Frankly, we don't know if dividing Microsoft Corp. into separate operating-systems and applications companies will increase competition any better than forcing it to accept changes in its business conduct or chopping it into three rival "Baby Bills." We do know that something must be done. Innovation is at the heart of America's current and future prosperity, and every effort must be made to keep markets totally open to the information technologies sweeping society.
Just read the absolutely chilling tale of abusive, monopolistic bullying by Microsoft against the best and the brightest in the high tech industry--Compaq, Sun Microsystems, IBM, Intel, and, of course, Netscape (www.usdoj.gov/atr/cases/ms_findings.htm). The story that emerges from conservative Judge Thomas P. Jackson's fact-finding is of Microsoft using its monopoly of computer operating systems to dominate PC makers, crush potential rivals, control Internet service providers, and harm consumers.
Alas, the tale doesn't end with his July, 1999, decision. It now appears that even as Microsoft was in court, it may have redesigned software to harm Palm handheld devices and configured Windows 2000 software to favor Microsoft server software. The behavior in new markets is similar to that which brought about the antitrust case in the first place.

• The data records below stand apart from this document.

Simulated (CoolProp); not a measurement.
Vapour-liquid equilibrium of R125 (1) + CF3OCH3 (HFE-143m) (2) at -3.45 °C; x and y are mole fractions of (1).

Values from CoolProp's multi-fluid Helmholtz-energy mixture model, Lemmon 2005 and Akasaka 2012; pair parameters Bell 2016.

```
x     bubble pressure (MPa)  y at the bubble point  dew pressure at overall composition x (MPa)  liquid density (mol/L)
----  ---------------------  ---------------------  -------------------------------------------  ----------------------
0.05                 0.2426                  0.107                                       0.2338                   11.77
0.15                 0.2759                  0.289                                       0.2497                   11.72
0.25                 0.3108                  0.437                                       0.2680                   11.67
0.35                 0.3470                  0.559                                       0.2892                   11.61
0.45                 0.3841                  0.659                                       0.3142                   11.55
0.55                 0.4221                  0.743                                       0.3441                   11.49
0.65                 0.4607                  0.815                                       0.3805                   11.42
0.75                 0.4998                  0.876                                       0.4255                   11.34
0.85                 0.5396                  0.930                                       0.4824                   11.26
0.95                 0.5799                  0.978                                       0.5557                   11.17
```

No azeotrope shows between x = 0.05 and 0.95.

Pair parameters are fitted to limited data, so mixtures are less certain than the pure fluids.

That conduct clearly stands out in the brief filed for the Justice Dept. by conservative Stanford economist Paul Romer, who said Microsoft acted to curb the innovations promised by Netscape's browser and Sun's Java programming language: "Microsoft's predatory acts had a chilling effect on innovative efforts by all people who might have developed other software Microsoft found threatening." And "consumers did not get the innovative products the technology being developed by Netscape and Sun might have delivered."
Innovation is the lifeblood of the economy, and behavior that inhibits it can't be accepted. The case against Microsoft isn't about big government vs. business, or civil-service clerks punishing successful entrepreneurs. It isn't even about pricing, the traditional measure of antitrust. It's about restraint of innovation--the worst sin in an era of technological change.
Romer, best known for his theoretical work on how innovation helps consumers, argues that splitting Microsoft into operating and applications companies would create new competitive markets. Small software companies would have greater incentive to innovate by selling to both of them, with consumers reaping the benefits. However the antitrust case against Microsoft plays out in the end, the solution must guarantee that innovation is promoted above all.